FCPA compliance a challenge for US oil, gas companies

Oct. 13, 2003
Few US federal statutes have generated as much controversy over how US companies do business abroad as the Foreign Corrupt Practices Act.

Few US federal statutes have generated as much controversy over how US companies do business abroad as the Foreign Corrupt Practices Act.

Since its passage more than 25 years ago, critics of the FCPA, which prohibits bribery of foreign government officials, have repeatedly claimed that it ties the hands of US businesses in competition with foreign companies.

Nevertheless, the FCPA, along with the recently passed Sarbanes-Oxley Act, remains at the forefront of US corporate-governance issues for any international oil and gas company.

FCPA origin, application

The FCPA prohibits bribery of a foreign official or a foreign political-party official in order to obtain business.1 The statute also prohibits tendering money to an intermediary, knowing that some or all of the amount will be given to foreign government officials. The FCPA, the impetus for which was born in the Watergate era (during the administration of US President Richard M. Nixon) amid revelations of illegal foreign payments and a US Securities & Exchange Commission program for voluntary disclosures, was passed in 1977. It was later amended in 1988 and 1998.

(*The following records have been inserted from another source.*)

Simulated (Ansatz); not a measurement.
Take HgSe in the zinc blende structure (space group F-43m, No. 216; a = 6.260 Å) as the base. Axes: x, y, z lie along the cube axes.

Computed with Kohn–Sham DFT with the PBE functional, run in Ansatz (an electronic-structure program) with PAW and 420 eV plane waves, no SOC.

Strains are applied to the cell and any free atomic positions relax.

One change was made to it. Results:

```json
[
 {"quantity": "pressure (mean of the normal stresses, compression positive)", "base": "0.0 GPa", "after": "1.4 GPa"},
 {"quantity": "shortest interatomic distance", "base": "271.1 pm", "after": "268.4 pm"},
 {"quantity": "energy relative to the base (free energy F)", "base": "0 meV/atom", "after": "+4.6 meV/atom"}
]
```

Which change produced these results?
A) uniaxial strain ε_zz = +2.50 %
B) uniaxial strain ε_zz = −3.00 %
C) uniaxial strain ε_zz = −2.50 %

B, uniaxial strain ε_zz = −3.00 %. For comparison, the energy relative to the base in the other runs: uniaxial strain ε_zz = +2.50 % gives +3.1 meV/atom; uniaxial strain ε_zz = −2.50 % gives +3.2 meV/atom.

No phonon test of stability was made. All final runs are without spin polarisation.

The scope of the application of the FCPA has caught many companies off guard. Both the SEC and the US Department of Justice enforce the statute. The FCPA not only prohibits bribes and attempted bribes of foreign officials, but it also has detailed accounting requirements. These requirements apply not just to domestic corporations but to any corporation that trades securities on a US stock exchange. If securities of a foreign corporation are sold in the US, for example, then the corporation is subject to the FCPA. The antibribery provisions specifically apply to issuers that have securities registered under the Securities Exchange Act of 1934 or are subject to the reporting requirements under the Exchange Act. The FCPA also applies to all officers, directors, employees, agents, or stockholders of such corporations that have securities registered under the Exchange Act.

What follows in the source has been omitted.